Larry Flynt: The Right to Be Left Alone, a 2007 documentary by director Joan Brooks-Marks, is a comprehensive account of the First Amendment Patriot side of the Hustler founder and is, in that way, a compelling look at the person who has arguably done the most to frame pornography (and often reckless humiliation in the guise of satire) as a Constitutionally-protected freedom.

It is impossible to watch this movie and not cheer Flynt as he throws oranges at federal judges, calls them motherfuckers and pussies, picks his nose at depositions, and hammers home his right to publish anything in the name of Free Speech protection. It is impossible not to see him as an heroic ornery smartass who had the courage to risk everything, even after an assailant put him in a wheelchair for life, for the purpose of individual liberties.

"If we're not going to offend anyone," Flynt says, "there's no reason for the First Amendment."

Detailing Hustler crusades to out hypocrisy in government (the magazine's uncovering of House Speaker-apparent Bob Livingston's marital infidelities resulted in his resignation) and coups like obtaining footage of the FBI's sting against car manufacturer/cocaine smuggler John DeLorean, The Right to Be Left Alone repeatedly shows what a big footprint/tire track Flynt has left in the publishing world.

And there is no better physical metaphor for sticking to an ideal than the slowed, measured speech of a man paralyzed in the line of duty juxtaposed with images of a brash, sideburned one-generation-away-from-hillbilly younger Flynt blustering his way through courtrooms and talk shows. Flynt was shot by Joseph Paul Franklin because the latter was sickened to see a black man and white woman together in the pages of Hustler.

(The younger Flynt, in retrospect, looks much more like Vince Vaughn than Woody Harrelson.)

But though the documentary, which debuted on the Independent Film Channel last month after a tour of festivals, takes pains to give time to Flynt detractors like the late Andrea Dworkin and Jerry Falwell, one question I would have liked to see asked was how Flynt would have felt to receive the Hustler Magazine treatment himself.

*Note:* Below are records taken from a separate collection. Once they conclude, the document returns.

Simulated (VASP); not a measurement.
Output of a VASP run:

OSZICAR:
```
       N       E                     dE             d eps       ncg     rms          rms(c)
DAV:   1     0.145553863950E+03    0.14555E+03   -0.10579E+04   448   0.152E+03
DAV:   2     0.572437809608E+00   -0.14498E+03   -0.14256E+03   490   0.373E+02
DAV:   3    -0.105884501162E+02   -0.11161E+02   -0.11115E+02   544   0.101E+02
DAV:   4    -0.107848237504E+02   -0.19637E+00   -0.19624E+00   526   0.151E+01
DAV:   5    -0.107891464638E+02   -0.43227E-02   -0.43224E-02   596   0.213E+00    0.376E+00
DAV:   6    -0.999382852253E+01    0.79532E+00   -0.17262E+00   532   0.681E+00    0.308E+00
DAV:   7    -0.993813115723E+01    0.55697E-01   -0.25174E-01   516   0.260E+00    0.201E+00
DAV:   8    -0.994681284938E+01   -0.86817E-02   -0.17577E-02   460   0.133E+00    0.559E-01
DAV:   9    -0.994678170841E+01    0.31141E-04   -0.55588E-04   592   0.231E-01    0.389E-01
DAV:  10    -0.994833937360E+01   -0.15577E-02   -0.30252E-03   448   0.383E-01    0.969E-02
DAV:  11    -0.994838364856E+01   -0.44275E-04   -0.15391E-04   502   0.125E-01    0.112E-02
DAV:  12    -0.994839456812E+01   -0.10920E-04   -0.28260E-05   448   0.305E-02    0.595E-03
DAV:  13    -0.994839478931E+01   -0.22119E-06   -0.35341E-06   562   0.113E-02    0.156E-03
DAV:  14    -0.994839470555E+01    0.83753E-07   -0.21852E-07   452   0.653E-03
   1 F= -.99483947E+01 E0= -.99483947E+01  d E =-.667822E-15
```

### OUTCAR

The closest Flynt comes to self doubt in the documentary is when he discusses the controversial Hustler "meat grinder" cover, in which a woman is fed through a meat grinder next to a caption proclaiming that Hustler (contrary to feminist accusations) doesn't treat women like pieces of meat.

"Even I admitted I was wrong on that one," Falwell says.

"Moral Majority" leader Falwell sued Flynt in the 80's when Hustler published a fake Campari ad that had Falwell recounting his first sexual experience in an outhouse with his own mother. A judge originally awarded Falwell $240,000 ("for hurting his feelings," Flynt says) but the decision was overturned. Later, Flynt and Falwell reconciled.

Flynt points out that today's generation takes Freedom of Speech for granted. In addition, today's porn generation also only knows Flynt as a man wheeled out to receive awards at adult conventions while the back half of the room won't shut up. So it is a pleasure to hear what he has to say up close, even if there is a nagging feeling that "First Amendment Freedoms" was just a convenient umbrella to hide under when someone objected to being depicted as having sex with his mother in a Tennessee outhouse.

In addition to liberal dollops of news footage (featuring the likes of Walter Cronkite, Harry Reasoner, Dan Rather, Tom Brokaw, Tavis Smiley, and John Stewart), The Right to Be Left Alone also examines Flynt's relationship with his late wife, Althea.

"She was my soulmate," Flynt says, lauding her intelligence, especially in someone so young. Althea developed a painkiller habit after Larry's shooting, which evolved into heroin abuse.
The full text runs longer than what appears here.